5. Describe your daily life routine.

My daily routine varies from week to week as I travel between LA and San Francisco every other week. The Bay Area is where I’m from and it’s also the current HQ for Rolling Projects. When I’m there, my days are non-stop. I wake up at 6am and it’s really full speed ahead from the moment I get up. I go straight to my office and check on each of my builds and the checklists and see where we are with each of them. I take note of what needs to get done that day and move on it. I’m usually ordering parts or picking up parts with tons of client calls in between. I get a lot of DM’s on social media asking me questions and I try to get back to potential customers quickly. My days are pretty diverse as far as what my goals and objectives are so I try to get the important things out of the way early. I end my day with some kind of workout. 

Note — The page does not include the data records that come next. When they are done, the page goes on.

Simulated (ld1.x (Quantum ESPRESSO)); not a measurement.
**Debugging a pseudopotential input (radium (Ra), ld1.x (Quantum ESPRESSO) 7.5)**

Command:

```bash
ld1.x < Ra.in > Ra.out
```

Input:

When I’m in LA I’m usually working from home. I wake up at 7:15am, which is a little later for me, but I’m not going into an office so I give myself a little extra sleep before I start my day. I give myself almost a full hour to catch up with news and have a coffee. I skim the Wall Street Journal to see if anything catches my eye. Once I’m all caught up, I get a run or a workout in before starting my daily phone calls. In LA I’m more focused on the planning side of things since I don’t have most of my builds in front of me. I’m either working on my evolving business plan, thinking of new ideas, brand development, as well as doing most of my project hunts where I’m constantly on the lookout for potential builds. I’m a bit looser when I’m in LA and I get a lot of my inspiration while I’m there. I live at the beach and I surf almost daily so I try to get in the water either around lunch or at the end of the day.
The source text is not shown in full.